Skip to main content

Bill Belichick: NFL Combine training works against rookies

NFL clubs have something of a "buyer-beware" mentality when it comes to results from the NFL Scouting Combine, where elite athletes have been known to improve their draft stock to an overinflated level.

Bill Belichick has another thought: seller beware.

The New England Patriots coach suggested back in July that draft prospects do themselves something of a disservice by spending January and February training for combine events rather than doing more football-specific training.

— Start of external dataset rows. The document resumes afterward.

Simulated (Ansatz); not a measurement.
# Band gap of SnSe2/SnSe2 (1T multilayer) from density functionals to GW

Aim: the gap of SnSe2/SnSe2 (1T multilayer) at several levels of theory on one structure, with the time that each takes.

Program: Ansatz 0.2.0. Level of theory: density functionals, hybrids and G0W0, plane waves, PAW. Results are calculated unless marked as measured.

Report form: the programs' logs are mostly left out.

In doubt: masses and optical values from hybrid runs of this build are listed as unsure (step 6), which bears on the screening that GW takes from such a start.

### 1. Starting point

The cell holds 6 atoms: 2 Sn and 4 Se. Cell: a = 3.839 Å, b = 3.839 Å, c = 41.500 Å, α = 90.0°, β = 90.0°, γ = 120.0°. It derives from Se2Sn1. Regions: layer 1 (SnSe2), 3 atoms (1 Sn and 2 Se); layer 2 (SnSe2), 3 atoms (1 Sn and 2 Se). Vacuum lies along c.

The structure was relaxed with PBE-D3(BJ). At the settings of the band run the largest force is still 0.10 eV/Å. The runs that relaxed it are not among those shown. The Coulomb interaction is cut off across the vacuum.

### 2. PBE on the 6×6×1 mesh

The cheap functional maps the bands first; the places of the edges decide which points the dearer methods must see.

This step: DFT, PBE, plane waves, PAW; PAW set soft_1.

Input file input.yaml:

"I think that's a huge mistake that a lot of those players make, but I'm sure they have their reasons for doing it," Belichick said, per the New England Sports Network. "We're training our players to play football, not to go through a bunch of those February drills. Yeah, our training is football intensive. We train them to get ready to play and ultimately that's what they're going to do. Maybe for some of those guys another activity in between or a pro day or whatever it is, but in the end, they're going to make their career playing football. We already know that with our guys, and we don't have to deal with any of that other stuff. We just train them for football. I think it's huge."

Belichick went on to decry the football value in combine training, and he suggested that prospects would be better served doing something else.

"I think there are a lot of players and I think a lot of players learn from that, that they look at their rookie year and feel like, 'I wasn't really as physically as well prepared as maybe I was in college or what I will be in their succeeding years in the league,' and train more for football and train less for the broad jump and three-cone drill and stuff like that. I think a lot of those guys hopefully learn that lesson and intensify their physical football training after they've had that year of, in a lot of cases, I would say non-football training or very limited training for actually football."

Belichick's argument that excellence in combine drills doesn't necessarily foretell excellence on the football field is most certainly on the mark. But as for his suggestion that prospects should be doing something else with their time in the weeks before the combine, who is he kidding? In January, most of them are just coming off a 13-game season following a bowl appearance. If they take just a week off to recuperate, they're then looking at a six-week window before the combine. It's a competitive environment to impress 32 NFL clubs and stake as much of a claim as possible to millions of dollars in rookie salaries.

For many, pro football is a short-term career that might not pay at all beyond the first contract signed. For some, excelling at the combine is the only chance to be drafted at all, much less flourish as a pro. So forgive them if they're more concerned about draft position than anything else at this time of year.

They'll be focused on football training soon enough.